A field specification may be a JSON object:

[24] field_spec ::= '{'
'"column"' ':'
[ ',' '"alias"' ':' string ]
[ ',' '"aggregate"' ':' boolean ]
[ ',' transform_spec ]
'}'

The "column" entry provides the column name, which must be defined as non-virtual in the IDL.

The "alias" entry provides a column alias. If no alias is specified, json_query uses the column name as its own alias.

The "aggregate" entry has no effect on the SELECT clause itself. Rather, it affects the construction of a GROUP BY class. If there is an "aggregate" entry for any field, then json_query builds a GROUP BY clause listing every column that is not tagged for aggregation (or that carries an "aggregate" entry with a value of false). If all columns are tagged for aggregation, then json_query omits the GROUP BY clause.

[25] transform_spec ::= '"transform"' ':' string ]
[ ',' '"result_field" ':' string ]
[ ',' '"params" ':' param_list ]

When a transform_spec is present, json_query selects the return value of a function instead of selecting the column directly. The entry for "transform" provides the name of the function, and the column name (as specified by the "column" tag), qualified by the class name, is the argument to the function. For example, you might use such a function to format a date or time, or otherwise transform a column value. You might also use an aggregate function such as SUM, COUNT, or MAX (possibly together with the "aggregate" tag).

The "result_field" entry, when present, specifies a subcolumn of the function's return value. The resulting SQL encloses the function call in parentheses, and follows it with a period and the subcolumn name.

The "params" entry, if present, provides a possibly empty array of additional parameter values, either strings, numbers, or nulls:

[26] param_list ::= '[' [ parameter { ',' parameter } ] ']'

Such parameter values are enclosed in single quotes, with any special characters escaped as needed, and inserted after the column name as additional parameters to the function. You might, for example, use an additional parameter to provide a format string for a reformatting function.

WHERE Clause

There are two types of where_condition: objects and arrays. Of these, the object type is the more fundamental, and occurs at some level in every where_condition. The array type is mainly a way of circumventing a limitation of the object type.

The object type of where_condition is a comma-separated list of one or more conditions:

[27] where_condition ::= '{' condition { ',' condition } '}'

The generated SQL will include a code fragment for each condition, joined by AND (or in some cases by OR, as described below).

As usual for entries in a JSON object, each condition consists of a unique string to serve as a key, a colon, and an associated value.

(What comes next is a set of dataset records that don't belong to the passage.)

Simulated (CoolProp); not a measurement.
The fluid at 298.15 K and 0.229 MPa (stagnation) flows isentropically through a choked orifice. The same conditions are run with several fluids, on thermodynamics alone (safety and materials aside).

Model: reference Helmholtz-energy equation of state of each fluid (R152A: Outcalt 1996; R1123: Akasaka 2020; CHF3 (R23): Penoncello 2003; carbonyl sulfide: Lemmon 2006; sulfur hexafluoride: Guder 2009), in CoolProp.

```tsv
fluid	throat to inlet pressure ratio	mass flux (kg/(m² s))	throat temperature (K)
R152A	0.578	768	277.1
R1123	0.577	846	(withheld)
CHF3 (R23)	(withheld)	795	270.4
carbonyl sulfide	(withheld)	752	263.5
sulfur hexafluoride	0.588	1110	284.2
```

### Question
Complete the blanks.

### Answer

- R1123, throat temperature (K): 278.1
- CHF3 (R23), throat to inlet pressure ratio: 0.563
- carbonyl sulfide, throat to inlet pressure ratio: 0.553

The key string may be the name of a column belonging to the relevant table, or it may be an operator string. In order to distinguish it from any possible column name, an operator string always begins with a plus sign or minus sign.

JSON requires that every key string be unique within an object. This requirement imposes some awkward limitations on a JSON query. For example, you might want to express two conditions for the same column: id > 10 and id != 25. Since each of those conditions would have the same key string, namely "id", you can't put them into the same JSON object.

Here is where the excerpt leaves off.